Turkey and the United States have signed a deal to open the former’s Incirlik air base to the U.S.-led coalition fighting the Islamic State group, the Turkish foreign ministry said Wednesday, according to Reuters. Wednesday also marked the heaviest airstrikes by Turkey against the Kurdistan Workers Party (PKK) after President Tayyip Erdogan ruled out a peace process, Reuters reported.
The Incirlik deal will reportedly help intensify the fight against ISIS militants in their strongholds across the Turkey-Syria border. Turkey, which until recently was not directly involved in the U.S.-led coalition's fight against ISIS in Syria, launched several cross-border strikes against the Sunni-militant group after an ISIS suicide bomber killed 32 people in the Turkish city of Suruc.
Incirlik Air Base, in southern Turkey, is close to several ISIS strongholds, and the expansion of U.S. operations there would help cut response times for coalition aircraft and increase their efficiency, Navy Capt. Jeff Davis, a Pentagon spokesman, reportedly said Monday.
Also on Wednesday, Turkey launched its heaviest aerial offensive yet on PKK installations, Reuters reported. Turkey regards the PKK as its enemy despite the latter's affiliation to the Kurdish People's Protection Units (YPG), which have been relatively successful in driving back the forces of ISIS -- a common enemy. As a result, the Turkish government's offensive against the PKK could be seen as counterproductive in its fight against ISIS militants.

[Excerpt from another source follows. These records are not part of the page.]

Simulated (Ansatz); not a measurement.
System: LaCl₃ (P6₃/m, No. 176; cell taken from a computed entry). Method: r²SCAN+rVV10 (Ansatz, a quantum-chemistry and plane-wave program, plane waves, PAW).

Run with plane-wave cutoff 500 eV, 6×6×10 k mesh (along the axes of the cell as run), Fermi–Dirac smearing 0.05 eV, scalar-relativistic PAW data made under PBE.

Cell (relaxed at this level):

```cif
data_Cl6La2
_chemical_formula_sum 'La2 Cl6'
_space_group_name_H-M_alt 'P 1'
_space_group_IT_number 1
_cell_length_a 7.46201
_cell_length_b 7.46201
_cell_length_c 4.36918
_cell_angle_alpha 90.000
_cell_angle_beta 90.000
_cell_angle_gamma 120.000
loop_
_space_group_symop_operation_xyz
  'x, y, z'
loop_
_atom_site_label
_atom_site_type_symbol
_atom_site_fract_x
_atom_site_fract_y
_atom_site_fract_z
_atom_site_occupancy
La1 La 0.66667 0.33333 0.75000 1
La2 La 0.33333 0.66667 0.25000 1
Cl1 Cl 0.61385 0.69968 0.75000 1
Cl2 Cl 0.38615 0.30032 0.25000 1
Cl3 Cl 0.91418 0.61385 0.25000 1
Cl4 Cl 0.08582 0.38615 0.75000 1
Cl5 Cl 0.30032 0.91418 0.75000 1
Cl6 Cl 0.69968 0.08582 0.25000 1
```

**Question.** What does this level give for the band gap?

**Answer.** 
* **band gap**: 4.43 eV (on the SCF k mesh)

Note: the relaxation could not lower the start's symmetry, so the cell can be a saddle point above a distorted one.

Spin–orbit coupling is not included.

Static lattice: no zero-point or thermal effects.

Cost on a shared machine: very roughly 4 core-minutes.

The YPG, the major Kurdish armed wing fighting ISIS in Syria, said Turkish tanks shelled a Kurdish-held village inside Syria on Sunday night, and YPG officials on Monday accused Turkey of fighting their forces rather than ISIS.
"Instead of targeting [ISIS] terrorists’ occupied positions, Turkish forces attack our defenders' positions," the statement read. "This is not the right attitude. We urge Turkish leadership to halt this aggression and to follow international guidelines. We are telling the Turkish Army to stop shooting at our fighters and their positions."